Let’s consider the facts. Yes, it was organized a mere
year and a half after Maithripala Sirisena became President and less than a
year after the UNP won the General Election.
There are two ways of looking at it.
Jehan says ‘too early’.
True. There’s another way. If such numbers could be drawn to Colombo a
mere year and a half after Maithripala Sirisena became President and less than
a year after the UNP won the General Election it does indicate discontent of a
significant nature. Putting it down to
the ex President’s charisma or the stupidity of his followers will not rob it
of this significance. Loyalties of
protestors, ‘true objectives’ of the organizers, the reasons that drew the
crowds are relevant of course, but in a political sense it is the show of
strength that counts. We are not talking
any more, after all, about the merits and demerits of one regime over another
here.
The march attracted massive numbers. Contrast it, for example, with the ‘marches’
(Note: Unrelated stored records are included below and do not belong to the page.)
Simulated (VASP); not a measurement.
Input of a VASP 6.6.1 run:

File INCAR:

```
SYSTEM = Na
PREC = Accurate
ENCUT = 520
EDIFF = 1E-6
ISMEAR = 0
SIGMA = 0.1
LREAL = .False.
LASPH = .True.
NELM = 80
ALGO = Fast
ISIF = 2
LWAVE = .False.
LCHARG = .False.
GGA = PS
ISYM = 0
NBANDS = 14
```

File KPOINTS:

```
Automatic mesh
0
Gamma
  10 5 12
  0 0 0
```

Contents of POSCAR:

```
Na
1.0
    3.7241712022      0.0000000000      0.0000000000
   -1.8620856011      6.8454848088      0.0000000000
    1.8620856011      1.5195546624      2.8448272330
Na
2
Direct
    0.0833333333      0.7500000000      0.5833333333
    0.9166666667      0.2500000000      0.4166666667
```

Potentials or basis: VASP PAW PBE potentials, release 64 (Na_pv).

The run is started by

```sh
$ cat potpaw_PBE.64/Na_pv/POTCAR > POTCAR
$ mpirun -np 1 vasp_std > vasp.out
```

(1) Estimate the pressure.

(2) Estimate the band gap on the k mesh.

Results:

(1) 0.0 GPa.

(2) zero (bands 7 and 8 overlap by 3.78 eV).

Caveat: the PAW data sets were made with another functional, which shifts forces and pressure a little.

that other Oppositions under different regimes organized at the tail-ends of
terms. This was put all those to
shame. Contrast it, also, with the rally
that the United National Party (UNP) organized at Hyde Park a few months
ago. On that occasion the organizers had
to shift the venue to Lipton Circus fearing that Hyde Park might not be
filled. This time Hyde Park was literally
dug up by the Government, forcing the demonstrators to Lipton Circus. The five roads leading to Lipton Circus were
‘peopled’ to a considerable distance. If
numbers matter, these do.
That numbers matter is in fact confirmed by the response of
the Government to the march. The United
National Party started off with a bold statement, vowing to affirm the
democratic right to protest. Good. It went downhill thereafter. The Government sought support of the courts
on the flimsiest of pretexts, threw obstacles in the way of the march, issued
dire threats of ‘disciplinary action’, threatened to expedite investigations
(obviously against the big names of the Joint Opposition), found a sudden
‘need’ to dig up Hyde Park, indulged in endless rubbishing of the protest, abused
state media especially Rupavahini; in short embarrassed itself at every
turn. Hardly the behavior one might
expect of a confident and secure regime!
The UNP, at least in secret, might say ‘not us, but them,’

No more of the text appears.